The Gallipoli Peninsula Peace Park covers almost the entire Peninsula and is protected in order to preserve the archaeological, cultural and military heritage of the area. The Anzac Commemorative Site is the site of the Anzac Day dawn service. It has been constructed with the approval of the Turkish Government because of the damage that was done annually to the Ari Burnu War Cemetery when the dawn services were held there.
The following information has been prepared to assist visitors wishing to attend the Anzac Day services at Gallipoli to plan their trip. We are sure that your visit to the Peninsula will be a memorable one. However, it is important for international visitors to understand that only very limited facilities are available. The Turkish Government strictly controls any development on the Peninsula in an attempt to preserve this important historical site. The organization of these facilities has only been possible with the assistance of the Australian and New Zealand Embassies in Ankara and through the cooperation of the Government of the Republic of Turkey.
Toilets exist at the Kabatepe Museum but at few other places in the Anzac area. 24 portable toilets and 12 Urinals of very high quality are installed annually by the Office of Australian War Graves from 23-25 April inclusive at the Anzac Commemorative Site. Similarly, the Office of Australian War Graves will install 12 portable toilets and 12 Urinals at the Lone Pine Site this year. The Director, Turkish National Parks also installs some additional toilets for the service at Lone Pine. These facilities have to cater for the approximately 15,000 visitors expected to attend Anzac Day services at the Park. There is no running water except at these toilets and no power or lighting except as provided by generators for the dawn service.
he weather at Gallipoli in April can be variable, ranging from very cold and windy to cool and wet. Visitors remaining overnight or arriving in the early hours of the morning should be appropriately dressed. Torches should be carried and some plastic sheeting in case of rain might prove useful.
There is extremely limited seating at the sites of the Anzac Day services on the Peninsula. At the Dawn Service, seating is provided for the official party. However, to maintain good viewing conditions for all visitors there are very few additional seats. At the Lone Pine Service later in the day, additional seating platforms have been constructed on either side of the cemetery. Nevertheless, there is insufficient seating to cater for the numbers attending.
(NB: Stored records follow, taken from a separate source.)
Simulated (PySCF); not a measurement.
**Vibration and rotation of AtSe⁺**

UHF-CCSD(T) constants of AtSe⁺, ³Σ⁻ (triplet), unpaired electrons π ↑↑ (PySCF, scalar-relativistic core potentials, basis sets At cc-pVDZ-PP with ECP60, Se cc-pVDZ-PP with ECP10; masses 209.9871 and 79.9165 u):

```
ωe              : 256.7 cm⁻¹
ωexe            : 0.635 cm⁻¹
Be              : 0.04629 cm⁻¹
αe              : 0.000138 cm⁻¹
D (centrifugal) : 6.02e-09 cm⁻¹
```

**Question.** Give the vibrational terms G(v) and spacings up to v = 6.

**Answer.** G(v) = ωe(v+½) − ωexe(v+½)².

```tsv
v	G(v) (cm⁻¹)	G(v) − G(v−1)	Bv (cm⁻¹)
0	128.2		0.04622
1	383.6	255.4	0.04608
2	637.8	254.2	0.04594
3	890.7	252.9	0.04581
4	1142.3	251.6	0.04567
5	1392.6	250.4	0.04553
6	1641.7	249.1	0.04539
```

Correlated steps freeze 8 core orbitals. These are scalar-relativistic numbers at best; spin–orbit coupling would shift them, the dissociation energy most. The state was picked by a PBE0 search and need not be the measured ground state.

There are no official refreshment stands catering for visitors. Local Turkish food and drink vendors sell their products within the Park; however, bottled water is not readily available. Visitors should note this limitation and plan accordingly. Rubbish disposal is provided and visitors are encouraged to respect the nature of Gallipoli as a Memorial and to use the bins.
The Turkish Army provides limited first aid facilities on the 25 April for visitors.
Unless accommodation is booked through travel agents, it is extremely difficult to find a hotel or hostel room in the Çanakkale or Eceabat area. Many travel directly to Gallipoli by coach from Istanbul 24 April and return late the next day, thereby avoiding the accommodation problem.
The Turkish Jandarma (Traffic Police) will close the direct route from Eceabat at 03:45. Therefore, the last useable public ferry leaving Canakkale will be at 03:00. All public traffic including coaches after that time will be diverted through Buyukanafarta and visitors may have to walk the last five to seven kilometers.
ROAD CLOSURES AND WAITING TIMES
Management of traffic in Turkey is the sole responsibility of the Turkish Gendarme (Traffic Police). Recent discussions concerning traffic flow at the Gallipoli Peninsula Peace Park on Anzac Day were held between Australian representatives, Turkish Authorities and the Turkish Tourist Bureau (TURSAB). Following these discussions, the traffic plan in place on the 25th April 2002 is likely to be as detailed here.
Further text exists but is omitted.